Age no barrier to globetrotting, as 76-year-old Korean-American backpacker shows
Hyo So one of a growing number of retired people who are picking up their rucksacks, travelling to exotic places and making new friends

It started with a quote he had heard on television about regret: that at the end of life, you are haunted not by the things you did, but by the things you didn’t do.
A few months later, Hyo So booked a hostel bed in Cairo and took off alone from his apartment in Los Angeles' Pico Union neighbourhood on his first-ever backpacking trip.

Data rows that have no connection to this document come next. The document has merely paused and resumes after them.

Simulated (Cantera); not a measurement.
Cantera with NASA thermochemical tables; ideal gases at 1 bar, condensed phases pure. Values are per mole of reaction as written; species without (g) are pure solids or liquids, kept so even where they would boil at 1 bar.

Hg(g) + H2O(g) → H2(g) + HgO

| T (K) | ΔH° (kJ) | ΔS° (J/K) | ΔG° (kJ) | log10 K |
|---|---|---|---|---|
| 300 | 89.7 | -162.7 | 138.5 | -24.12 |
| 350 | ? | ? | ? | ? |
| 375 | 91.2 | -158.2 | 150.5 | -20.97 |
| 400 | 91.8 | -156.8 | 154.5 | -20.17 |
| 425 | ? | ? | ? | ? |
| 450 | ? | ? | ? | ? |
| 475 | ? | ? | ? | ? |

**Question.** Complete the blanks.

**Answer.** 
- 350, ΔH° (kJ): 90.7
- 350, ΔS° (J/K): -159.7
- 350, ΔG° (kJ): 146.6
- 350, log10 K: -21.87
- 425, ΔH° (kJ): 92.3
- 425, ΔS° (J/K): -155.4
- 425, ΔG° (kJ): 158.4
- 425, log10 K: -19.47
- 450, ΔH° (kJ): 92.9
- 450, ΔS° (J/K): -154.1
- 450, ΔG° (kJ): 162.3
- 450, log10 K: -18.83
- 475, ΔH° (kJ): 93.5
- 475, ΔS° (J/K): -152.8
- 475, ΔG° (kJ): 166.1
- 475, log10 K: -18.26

Since then, he has made his way through some 40 countries – crossing the Gobi Desert, chatting with Maasai tribesmen in Kenya, charming fellow backpackers in Kingston by singing Jamaica Farewell. He has been mistaken for a beggar in Central America while holding an empty coffee cup, kept awake in threadbare dorm rooms with more than a dozen other beds and has been inflicted with more than his share of traveller’s diarrhoea.
“Life is experiences – and not just the good, positive ones,” he says. “This is living.”
So knows a thing or two about living – he’s 76 years old.
It has long been a rite of passage to set off into the world and travel on a shoestring – have adventures, meet strangers, experience a close call or two and find yourself before you settle into your adult life.